India has emerged as a major arms purchaser in the past few years, despite the slow pace of acquisition and defence modernisation. India’s defence imports, of which there is no accurate figure, are estimated to have been around $15 billion in 2010-11. A heightened threat perception and a determined effort to overcome technological obsolescence in defence equipment are driving this process. However, such a high level of imports tacitly admits to the failure of the domestic defence production establishment, barring a few exceptions, to meet the requirement of the armed forces, both in terms of requisite volume and cutting-edge sophistication. The current offset policy requiring foreign vendors bagging deals over Rs 300 crore ($60 million) to procure 30 per cent of components from domestic vendors was formulated to ensure a steady supply of components and spares intended to insulate the armed forces from unforeseen events, as well as ramp up domestic manufacturing and technical capabilities through technology transfer from the foreign vendor to domestic firms. The programme to date has met with limited success due to a combination of policy schizophrenia, which results in confusing signals to the private sector and the inherent limitations of the Indian manufacturing sector.
Lack of policy clarity has restricted private sector participation in defence procurement to supplying components and subsystems. Of the 30 per cent of defence supplies procured domestically, the private sector barely supplies 9 per cent. Research and Development and mass production are still largely the preserve of the state sector. However, more recently the Indian private sector has demonstrated capability to undertake complex manufacturing required for defence. Hence, a clearly articulated defence procurement policy would encourage the private sector to invest in R&D and ramping up manufacturing capabilities. Indian industry has rightly complained that the absence of an assured stream of orders does not permit the scale economies, without which profitability is not possible. Greater involvement of the private sector in defence production would allow the defence PSUs to focus on the more risky R&D, where returns are more uncertain. It would arguably take India closer to its cherished objective of sourcing more than 70 per cent of military hardware domestically. Ironically, a vibrant domestic manufacturing sector would make joint ventures between foreign vendors and domestic players more successful, by way of enhancing the technology-absorption capacity of the latter.

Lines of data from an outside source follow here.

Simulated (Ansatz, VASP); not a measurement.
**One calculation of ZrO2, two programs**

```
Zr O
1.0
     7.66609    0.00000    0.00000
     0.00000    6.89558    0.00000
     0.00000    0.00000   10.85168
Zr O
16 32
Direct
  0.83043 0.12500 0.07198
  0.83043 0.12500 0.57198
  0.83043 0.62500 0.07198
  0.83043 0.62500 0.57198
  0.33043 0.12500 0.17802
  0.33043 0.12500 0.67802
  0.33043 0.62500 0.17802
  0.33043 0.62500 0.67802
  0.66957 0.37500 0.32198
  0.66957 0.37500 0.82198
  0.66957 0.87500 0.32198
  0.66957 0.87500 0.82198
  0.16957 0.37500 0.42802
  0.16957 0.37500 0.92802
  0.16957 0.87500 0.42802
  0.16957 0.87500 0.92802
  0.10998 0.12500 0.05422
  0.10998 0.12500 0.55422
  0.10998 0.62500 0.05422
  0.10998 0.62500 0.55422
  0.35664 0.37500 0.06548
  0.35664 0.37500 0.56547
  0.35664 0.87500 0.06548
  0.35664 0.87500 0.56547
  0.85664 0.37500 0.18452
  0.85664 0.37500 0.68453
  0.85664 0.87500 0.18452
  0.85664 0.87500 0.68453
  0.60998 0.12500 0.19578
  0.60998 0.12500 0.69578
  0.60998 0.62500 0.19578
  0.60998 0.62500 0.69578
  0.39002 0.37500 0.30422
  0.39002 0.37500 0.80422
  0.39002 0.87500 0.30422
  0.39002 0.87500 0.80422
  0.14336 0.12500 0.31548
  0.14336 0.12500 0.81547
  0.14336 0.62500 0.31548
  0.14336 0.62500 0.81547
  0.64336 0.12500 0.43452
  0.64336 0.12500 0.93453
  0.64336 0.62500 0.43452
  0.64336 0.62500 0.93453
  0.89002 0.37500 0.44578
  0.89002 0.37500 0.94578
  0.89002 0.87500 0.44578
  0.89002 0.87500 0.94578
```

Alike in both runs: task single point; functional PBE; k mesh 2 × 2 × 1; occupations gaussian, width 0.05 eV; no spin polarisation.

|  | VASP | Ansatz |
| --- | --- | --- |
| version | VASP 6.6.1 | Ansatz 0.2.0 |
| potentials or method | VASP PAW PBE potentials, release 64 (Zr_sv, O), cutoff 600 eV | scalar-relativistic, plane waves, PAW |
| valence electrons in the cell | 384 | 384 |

Collaboration between the public and private sectors needs to be taken several notches higher. This would call for an active system of technology diffusion, which would also involve universities, to ensure that the science and technology capabilities are optimally utilised. Such a system has been widely implemented in the United States for over five decades. The technology spillovers generated have had economy-wide effects and have, in turn, spawned several industries such as semiconductor, supercomputing, biotechnology among others. India should seek to create a similar system even if on a smaller scale. It makes little sense for India to fund the development of capabilities in the US, Russia, France and Israel. India’s defence spending should benefit the Indian economy, either directly or through a more calibrated offset policy. To this end, the defence ministry’s decree that all future battleships will be built in India is welcome as is the decision to extend the scope of defence offsets to civil aerospace and in developing weapons and equipment for internal security roles. A clearly focused policy can imminently meet the dual objectives of ensuring an uninterrupted stream of defence equipment, while simultaneously deepening domestic manufacturing capability.